When it comes to setting policy in Syria, Secretary of State John Kerry is “not taken seriously” and is “laughed at” in the larger Middle East, Breitbart Jerusalem bureau chief and senior investigative reporter Aaron Klein stated in a radio interview on Wednesday.
Klein was speaking during his weekly segment on John Batchelor’s popular national radio show.
Click below to listen to Klein’s full segment on Batchelor’s program.
Klein, reporting from Tel Aviv, told Batchelor that he heard the anti-Kerry sentiment from diplomats in the region regarding U.S. policy in Syria:
What I’m hearing is that the Middle East right now is entirely disappointed by John Kerry, by the United States. There is no leadership. There is almost nothing being done on the American side. America has almost completely abandoned Syria to Russia; to what Russia wants in the ceasefire agreement. … The United States has been largely absent. …
John Kerry, by the way, is not taken seriously in the Middle East and beyond. He’s laughed at. There is no policy. He hasn’t presented anything serious.
Kerry has been attempting to broker a ceasefire agreement in Syria. But Klein says it is Russian President Vladimir Putin who has taken the leadership position in trying to arrange a vaguely-defined halt in hostilities scheduled to take effect Saturday.
The Guardian reported:
The Russian president spoke by phone to leaders in Iran, Saudi Arabia, Israel, and Syria in an attempt to garner support for the ceasefire, and explain its complex details.
He has also opened a coordination centre to which the warring parties can send complaints of specific breaches of the truce.
The truce will not apply to zones controlled by the Islamic State and the al-Qaeda-affiliated Nusra Front.
However, Klein said ceasefire efforts may be complicated by the Assad regime’s insistence on labeling rebel groups as terrorists.
Klein is not the only one mocking Kerry’s Syria diplomacy. Shadi Hamid, a senior fellow at the Brookings Institute, was quoted stating, “The only one holding out hope is John Kerry.”
“Right now, it’s hypothetical and not based on anything real. How Kerry even explained it in his own words, it’s hard to take seriously,” Hamid stated.
Klein, however, was speaking to what he said was the absence of a larger cohesive U.S. policy in Syria.

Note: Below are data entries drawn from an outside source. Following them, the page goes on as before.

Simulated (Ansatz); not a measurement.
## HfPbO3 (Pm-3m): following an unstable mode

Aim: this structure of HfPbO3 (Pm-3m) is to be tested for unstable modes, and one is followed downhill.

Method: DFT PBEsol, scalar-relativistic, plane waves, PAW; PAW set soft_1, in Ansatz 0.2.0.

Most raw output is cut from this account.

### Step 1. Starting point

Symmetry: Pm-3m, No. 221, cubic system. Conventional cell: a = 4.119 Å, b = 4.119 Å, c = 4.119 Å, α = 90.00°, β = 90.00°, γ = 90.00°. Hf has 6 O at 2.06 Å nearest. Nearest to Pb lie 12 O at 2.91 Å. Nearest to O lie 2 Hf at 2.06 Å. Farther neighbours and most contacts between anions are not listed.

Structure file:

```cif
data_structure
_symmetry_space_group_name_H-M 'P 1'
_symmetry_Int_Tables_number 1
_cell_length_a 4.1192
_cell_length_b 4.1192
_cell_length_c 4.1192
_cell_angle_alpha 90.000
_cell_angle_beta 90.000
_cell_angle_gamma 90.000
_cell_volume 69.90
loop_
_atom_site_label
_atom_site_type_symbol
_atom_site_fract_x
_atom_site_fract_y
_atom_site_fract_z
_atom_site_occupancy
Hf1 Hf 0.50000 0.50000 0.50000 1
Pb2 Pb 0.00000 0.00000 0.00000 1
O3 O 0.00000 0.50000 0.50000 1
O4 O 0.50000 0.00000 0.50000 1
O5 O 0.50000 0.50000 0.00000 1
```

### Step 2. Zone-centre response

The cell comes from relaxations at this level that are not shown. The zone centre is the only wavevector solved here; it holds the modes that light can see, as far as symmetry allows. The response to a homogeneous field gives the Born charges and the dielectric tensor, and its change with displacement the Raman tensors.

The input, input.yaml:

On Thursday, Kerry cited previously unheard Pentagon estimates essentially making public the dim chances of creating any future safe-zone or no-fly-zone in Syria.
ABC News reported:
Kerry said today that creating a safe zone isn’t as simple as it sounds. In addition to controlling the airspace, Kerry said, a large troop presence would be required to shield the population from ISIS attacks on the ground.
“All this talk about safe zones does not go through the process of what it really means,” Kerry said.
“Our Pentagon estimates that to have a true safe zone in the north of the country you may have upwards of fifteen to thirty thousand troops. Now are we ready to authorize that? Are we ready to put them on the ground?”
Aside from the inherent physical and political risks of putting a large number of U.S. troops on the ground inside Syria, the U.S. worries about potential conflicts with Russia, which is also conducting an aerial bombing campaign over Syria.
Creating a no-fly zone would most likely mean the U.S. would have to enforce that rule against Russian jets – a potentially dangerous scenario.
Nevertheless, Kerry said that the U.S. is considering other options if a ceasefire can’t be reached inside Syria.